My 1896 edition of Maud C. Cooke's Social Life or the Manners and Customs of Polite Society has a wonderful chapter on "Bicycle Etiquette." Some excerpts:

"It is distinctly understood in the first place that 'cycling' isthe correct word; the up-to-date woman dares not speak of bicycling nor of wheeling."

"If in town, the early hours of the morning are chosen for a ride through the park. This is on the same principle that it is considered good form for a young woman to drive only in the morning, that is, when she herself is the whip. In the country the rules, both as regards cycling and driving, are not as rigid. The maiden, however, who is a stickler for form, does all her cycling in the hours which come before noon-unless there be a special meet, a bicycle tea, for instance, or a spin by moonlight."

"Neither is it correct for a young woman to ride unaccompanied . The unmarried woman who cycles must be chaperoned by a married lady-as every one rides nowadays, this is an affair easily managed. Neither must the married woman ride alone; failing a male escort, she is followed by a groom or a maid. A woman is very fortunate if among her men or women servents, one knows how to ride a bicycle. Ladies occasionally go to the expense of having a servant trained in the art."

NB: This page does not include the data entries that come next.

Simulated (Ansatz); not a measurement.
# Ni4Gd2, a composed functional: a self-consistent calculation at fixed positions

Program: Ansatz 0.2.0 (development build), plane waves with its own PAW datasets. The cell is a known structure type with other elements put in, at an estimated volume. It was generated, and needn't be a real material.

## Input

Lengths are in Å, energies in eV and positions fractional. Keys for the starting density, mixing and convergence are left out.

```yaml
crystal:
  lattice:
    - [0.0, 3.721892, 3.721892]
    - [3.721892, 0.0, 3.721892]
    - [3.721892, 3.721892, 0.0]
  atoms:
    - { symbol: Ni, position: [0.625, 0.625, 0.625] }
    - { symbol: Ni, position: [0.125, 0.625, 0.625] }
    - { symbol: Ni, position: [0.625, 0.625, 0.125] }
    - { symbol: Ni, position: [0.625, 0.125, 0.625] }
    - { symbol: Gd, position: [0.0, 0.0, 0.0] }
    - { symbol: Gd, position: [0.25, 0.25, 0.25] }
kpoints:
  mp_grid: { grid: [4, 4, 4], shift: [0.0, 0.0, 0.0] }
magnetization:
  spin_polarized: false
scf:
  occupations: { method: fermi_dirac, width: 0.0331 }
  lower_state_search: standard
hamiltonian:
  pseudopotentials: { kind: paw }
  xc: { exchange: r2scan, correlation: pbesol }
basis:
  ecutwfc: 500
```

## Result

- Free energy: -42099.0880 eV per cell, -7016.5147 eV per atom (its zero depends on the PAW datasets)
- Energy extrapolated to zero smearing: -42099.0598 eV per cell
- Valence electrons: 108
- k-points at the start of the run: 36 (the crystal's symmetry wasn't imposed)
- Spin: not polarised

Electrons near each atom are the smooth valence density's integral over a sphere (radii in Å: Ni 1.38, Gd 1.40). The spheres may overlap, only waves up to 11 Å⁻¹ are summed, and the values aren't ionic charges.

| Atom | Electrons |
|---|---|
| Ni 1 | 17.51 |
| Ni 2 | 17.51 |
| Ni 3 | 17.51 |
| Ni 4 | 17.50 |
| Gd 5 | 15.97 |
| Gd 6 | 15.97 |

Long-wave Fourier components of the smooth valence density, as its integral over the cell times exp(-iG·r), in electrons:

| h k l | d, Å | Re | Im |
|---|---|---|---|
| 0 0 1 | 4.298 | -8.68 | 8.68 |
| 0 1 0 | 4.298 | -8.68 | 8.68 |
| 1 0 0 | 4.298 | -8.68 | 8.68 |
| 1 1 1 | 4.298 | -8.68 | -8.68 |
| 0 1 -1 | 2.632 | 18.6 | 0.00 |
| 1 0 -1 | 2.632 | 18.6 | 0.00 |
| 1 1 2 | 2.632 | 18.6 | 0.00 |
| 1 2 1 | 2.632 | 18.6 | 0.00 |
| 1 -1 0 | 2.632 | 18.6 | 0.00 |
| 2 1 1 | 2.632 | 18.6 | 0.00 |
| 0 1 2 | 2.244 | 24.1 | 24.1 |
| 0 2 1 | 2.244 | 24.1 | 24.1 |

"Very gallant escorts use a towrope when accompanying a lady on a wheeling spin. These are managed in various ways; one consists of an India-rubber door-spring just strong enough to stretch a little with the strain, and about six feet of shade cord . . . A gentle pull that is a bagatelle to a strong rider is of great assistance to a weak one up hill or against a strong wind." "No ordinary woman who rides once or twice a week should go more than ten miles on a trip . . .Very few women have ever been injured in a bicycle who kept to this rule . . .Properly used, a wheel is certainly a promoter of health . . . It gains for women that ideal condition of the flesh so prized by sculptors and artists, namely a firm, solid tissue when the muscles are flexed, and a softness of an infant with muscular relaxation. It develops the entire torso and limbs, it renders one's nerves like steel and is a splendid antidote for headaches."